By Chief Master Sgt. Gary Emery, USAF
HURLBURT FIELD, Fla., Aug. 30, 2006 – Terrorists and their supporters around the world soon will be under the gaze of a powerful "unblinking eye" providing information on their whereabouts to a "brain" here. The reactivation of the 11th Intelligence Squadron here marks a milestone for Air Force Special Operations Command, which gains its first intelligence squadron. The 11th IS, commanded by Lt. Col. David Hambleton, is assigned to Air Force Special Operations Forces, AFSOC's warfighting headquarters.
The squadron's mission is to process, exploit and disseminate to commanders information gathered by AFSOC's MQ-1 Predator unmanned aerial vehicles and other airborne intelligence and surveillance sources, Hambleton said. The Predator is a medium-altitude, long-endurance, remotely piloted aircraft operated by the 3rd Special Operations Squadron at Creech Air Force Base, Nev.
Operators at Creech use remote controls to fly Predators anywhere in the world, around the clock. That capability, when fully realized, will create what Army General Doug Brown, commander of U.S. Special Operations Command, calls an "unblinking eye" for special operations forces. But even an unblinking eye is worthless without a brain to process the information the eye sees, said Air Force Col. Timothy Leahy, AFSOF vice commander. "That's where the 11th IS comes in," he said.
"We're going to extract intel value from data streams coming off (reconnaissance aircraft), figure out what the bad guys are doing and provide information to special ops commanders so they can make combat decisions," Hambleton said. "Basically, the 3rd SOS will provide the data, and we'll tailor it for the SOF customer forward."
Special operations forces require SOF-specific intelligence, Hambleton said. So the entire data gathering-analysis-combat commander chain is specialized and unique compared to the way other Air Force commands process and disseminate data, he said. For instance, AFSOC is the only major command where the intelligence weapons system, called the distributed common ground system, works hand-in-hand with the air operations center. In AFSOC, both the DCGS and AOC report to the AFSOF commander, Col. Michael Callan.
"I'm very excited to see the 11th IS a reality," Callan said. "Many dedicated members of the AFSOF and AFSOC staffs have worked very hard to make this day happen.

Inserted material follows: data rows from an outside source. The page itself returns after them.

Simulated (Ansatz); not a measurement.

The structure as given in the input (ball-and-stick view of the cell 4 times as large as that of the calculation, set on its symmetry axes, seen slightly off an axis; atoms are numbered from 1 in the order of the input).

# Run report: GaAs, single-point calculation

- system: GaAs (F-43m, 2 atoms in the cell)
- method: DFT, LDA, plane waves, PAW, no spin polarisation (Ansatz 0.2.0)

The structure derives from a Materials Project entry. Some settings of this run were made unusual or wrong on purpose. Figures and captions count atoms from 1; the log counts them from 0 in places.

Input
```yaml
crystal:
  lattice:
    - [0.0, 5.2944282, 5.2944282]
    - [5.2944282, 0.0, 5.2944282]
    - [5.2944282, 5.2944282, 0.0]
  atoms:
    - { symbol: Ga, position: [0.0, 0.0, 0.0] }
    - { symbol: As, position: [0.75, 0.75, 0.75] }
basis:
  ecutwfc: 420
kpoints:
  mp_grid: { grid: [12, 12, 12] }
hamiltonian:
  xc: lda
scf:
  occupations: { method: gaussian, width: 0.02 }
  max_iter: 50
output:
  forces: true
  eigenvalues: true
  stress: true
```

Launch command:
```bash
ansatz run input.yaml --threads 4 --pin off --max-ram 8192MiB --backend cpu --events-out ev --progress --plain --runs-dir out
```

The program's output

"Having the 11th IS provide dedicated intelligence support to our warfighters will make us better able to find, fix and finish our adversaries," he said. "I welcome Colonel Hambleton and his squadron members to AFSOF".
In the war on terrorism, tracking down elusive enemies is akin to what Air Force Lt. Gen. Michael W. Wooley, AFSOC commander, calls "finding the proverbial needle not in a haystack, but hiding among other needles."
Intel specialists of the 11th IS will "be able to discern what that needle among needles is doing," Leahy said. "Once the operators of the 11th Intelligence Squadron find and fix the enemy, the world's best special operators, riding in the back of AFSOC aircraft, will go in and finish them."
(Air Force Chief Master Sgt. Gary Emery is assigned to Air Force Special Operations Command Public Affairs.)